Back in the early 1980s I thought I'd combine my interests in minor league baseball and vintage baseball cards by assembling a collection of the Obak cigarette cards that were distributed on the West Coast in 1909, 1910 and 1911.I didn't realize it then, but those cards are so much rarer than most of the contemporary T206 cards from "Back East" that putting together complete sets of the Obak could take decades to accomplish -- and that's if a guy had more money than God to buy the cards when they became available.At about the time I started my Obak collection I also started researching the players who appeared in the sets. Over the course of several long Wisconsin winters I pored over microfilms of The Sporting News and The Sporting Life from the period several years before to several years after the Obak cards circulated, making prodigious notes on 3x5 file cards for each player in the set.I gave up trying to collect the T212s (that's the catalog number Jefferson Burdick assigned the three sets in the pioneering American Card Catalog in 1939), long ago, and have since sold off all my Obaks, one-by-one, first on eBay, then on the Net 54 baseball card forum. As I was selling each card, I included interesting tidbits about each player from my notes. The bidders seemed to like learning a little bit about these guys on the cards, so I thought I'd now begin sharing their stories here. Please excuse the lo-res nature of the card pictures; they were scanned for my auctions many years ago.
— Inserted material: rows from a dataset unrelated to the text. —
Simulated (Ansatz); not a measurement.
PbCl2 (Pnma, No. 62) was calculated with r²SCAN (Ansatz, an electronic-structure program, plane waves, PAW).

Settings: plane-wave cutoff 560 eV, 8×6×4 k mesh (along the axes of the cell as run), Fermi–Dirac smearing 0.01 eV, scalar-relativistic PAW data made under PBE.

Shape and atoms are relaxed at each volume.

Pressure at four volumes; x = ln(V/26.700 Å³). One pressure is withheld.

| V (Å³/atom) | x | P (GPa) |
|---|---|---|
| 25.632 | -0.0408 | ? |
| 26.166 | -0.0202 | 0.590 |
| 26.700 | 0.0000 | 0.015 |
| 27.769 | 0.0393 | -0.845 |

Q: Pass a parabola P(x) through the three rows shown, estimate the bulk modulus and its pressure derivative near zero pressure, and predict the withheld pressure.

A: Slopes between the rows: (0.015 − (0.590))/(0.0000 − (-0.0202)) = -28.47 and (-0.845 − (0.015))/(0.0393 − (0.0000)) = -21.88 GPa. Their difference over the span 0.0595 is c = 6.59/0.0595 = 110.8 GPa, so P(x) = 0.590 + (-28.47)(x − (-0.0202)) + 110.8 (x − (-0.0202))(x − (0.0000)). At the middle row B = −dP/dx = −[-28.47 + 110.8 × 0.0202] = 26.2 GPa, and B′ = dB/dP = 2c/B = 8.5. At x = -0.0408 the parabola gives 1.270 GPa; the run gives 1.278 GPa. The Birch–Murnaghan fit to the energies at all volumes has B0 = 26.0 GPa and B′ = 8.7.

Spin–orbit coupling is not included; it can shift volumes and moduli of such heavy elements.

Ferreting out George Wheeler's identity was one the more challenging during my Obak biography quest. I had it wrong for a long time, attributing his Obak cards to George Harrison Wheeler, rather than the correct George Louis Wheeler. The George Wheelers' careers overlapped around the time of the cigarette card era.
Again it was the SABR Minor League Database that straightened things out for me. This George Wheeler was really even a Wheeler, he was born George L. Heroux in Methuen, Mass., on either July 30 or Aug. 3 (sources differ), 1869. George was a right-handed pitcher who is said to have thrown lefty on occasion; he was a switch hitter, as well. Naturally enough he began his pro career in the northeast, at the age of 22 in 1892. Between 1892-1896 he played in the Class B New England League for Manchester/Lawrence, Lewiston and Bangor.
In mid-September of 1896 he made his major league debut with the Philadelphia Phillies. He was 1-1, earning a permanent spot in the 1897 rotation. He had an 11-10 record that year and pitched part of each of the next two seasons with the Phils, playing with Rome of the N.Y. State League in between major league tours (and also in 1900-1901). His overall big league record was 21-20 with a 4.24 ERA.
Wheeler also pitched in the American League, but it was in 1900 for the Milwaukee Brewers, before the A.L. was considered a major league. After opening the 1902 season with the Syracuse Stars of the NYSL, Wheeler took his act to the West Coast, where he spent the rest of his baseball days, increasingly filling the role of a utility player and pinch hitter. He played with Los Angeles in 1902 and 1903, before the formation of the Pacific Coast League as aClass A minor league. He opened 1904 wiht L.A., then moved to San Francisco through the 1907 season. He was traded back to the Angels in 1908 and closed out his playing days with them in 1911. He appears in al three Obak card sets of the era.
In 1913-1914 he managed Fresno in the outlaw California League and in mid-season 1914 joined the Northwestern League's umpiring staff. When his baseball days were over, Wheeler retired to farming. He died in Santa Ana, Calif. on March 21, 1946.